Toronto Maple Leafs: Bad Nylander Takes Driving Me Nuts

TORONTO, ON - MARCH 24: Toronto Maple Leafs center William Nylander (29) celebrates scoring a goal in the third period during a game between the Detroit Red Wings and the Toronto Maple Leafs at Air Canada Centre in Toronto, Ontario Canada. The Toronto Maple Leafs won 4-3. (Photo by Nick Turchiaro/Icon Sportswire via Getty Images)
TORONTO, ON - MARCH 24: Toronto Maple Leafs center William Nylander (29) celebrates scoring a goal in the third period during a game between the Detroit Red Wings and the Toronto Maple Leafs at Air Canada Centre in Toronto, Ontario Canada. The Toronto Maple Leafs won 4-3. (Photo by Nick Turchiaro/Icon Sportswire via Getty Images)

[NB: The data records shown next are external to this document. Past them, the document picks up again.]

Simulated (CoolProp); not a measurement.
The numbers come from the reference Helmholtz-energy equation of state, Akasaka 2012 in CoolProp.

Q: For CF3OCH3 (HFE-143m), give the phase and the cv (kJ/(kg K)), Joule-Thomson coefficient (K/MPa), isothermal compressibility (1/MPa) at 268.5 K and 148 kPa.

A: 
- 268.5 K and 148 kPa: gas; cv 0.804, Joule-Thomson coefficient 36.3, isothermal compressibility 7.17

The Toronto Maple Leafs are going to sign William Nylander.

No one is offer-sheeting him.  He isn’t getting traded.  The Leafs do need him, and Mitch Marner is not significantly better than he is.  The Toronto Maple Leafs and William Nylander will eventually settle on a deal, and hopefully we can forget about the horrible, horrible analysis we are seeing in regards to this mess.

First of all, there hasn’t been an offer sheet in the NHL since 2011 when the Flyers gave one to Shea Weber and Nashville matched.  Even if someone does offer-sheet Nylander, which they won’t, the Leafs will match.

Why? Because the compensation is terrible.  Four first round picks sounds nice and all, but the odds of actually securing an elite player are much, much, much less than one in four.  You have almost no chance of getting back a similar player, and even if you did, he wouldn’t be ready to help for years.   Not happening.

A Trade

A trade?  The trades I see floated about are just dumb.  No offense, but do people even think them through before saying them out loud?

Let’s take the most popular one: Nylander for Colton Parayko.  If they were the same age, I wouldn’t mind this because Parayko is a good player.  But he’s making $5.5 million for the next three years and then he’s a UFA at 28, meaning that, if he’s actually worth trading for Nylander, he’ll need to be re-signed as he enters his declining years for something in the $8 million neighborhood.

Since you can probably sign Nylander to a three-year bridge deal for $5.5, why would you do this?  Don’t forget that after Marner and Kapanen, the Leafs are just as weak (arguably weaker) on the wing than they are at defense where they’ve got Rielly, Gardiner and Dermott + Borgman, Sandin, Liljegren and Durzi.

Given the age and salaries of the players, Parayko for Nylander is a loser for the Leafs.  Like I said before, you only trade Nylander for a potentially elite defenseman of the same age, hopefully one on an ELC.

Rasmus Dahlin, Charlie MacAvoy, Zach Werenski, or Evan Bouchard….those are one for one trades I could get behind.  Anything else, forget it.

Nylander Is Way Better than Credited

Nylander scored 61 points last year.  But he’s more than “just” a 60 point winger.  Auston Matthews missed 25% of the season and Nylander was still just four points away from the top ten in 5v5 scoring for the entire league. He outscored Tavares, Malkin, Crosby and Tarasenko at 5v5.

If Nylander was on the top PP unit (as nearly all players at his level are) he would have been a top ten scorer in the over-all scoring race.  And you can’t credit Matthews with his success because he was without Matthews for a quarter of the season.

Therefore, Nylander is indisputably an elite player.  In the NHL can you name even one example of a team trading an elite 21 year old winger and getting back equal value?  I looked it up and Taylor Hall says hi.

Back to the defenseman proposals.  The idea is that the Toronto Maple Leafs are so good offensively that they need to convert Nylander into a defenseman. This is just wrong.

First of all, balance is overrated.

A Nylander-Kadri third line gives you a massive edge over virtually all of your competition.  If you add a top pairing defenseman, you don’t get that edge – he just goes against other top defenseman.  Adding wins to the lineup improves your team, it doesn’t really matter where you add them.  Balance is a fallacy.  (Plus people often seem to forget that the Leafs have the best left-side defense in the NHL).

To conclude, trading William Nylander, who is an elite player and one of the best players ever drafted by the Toronto Maple Leafs, would be stupid.

In the NHL, if there is one rule about roster construction it’s this: you don’t trade elite players.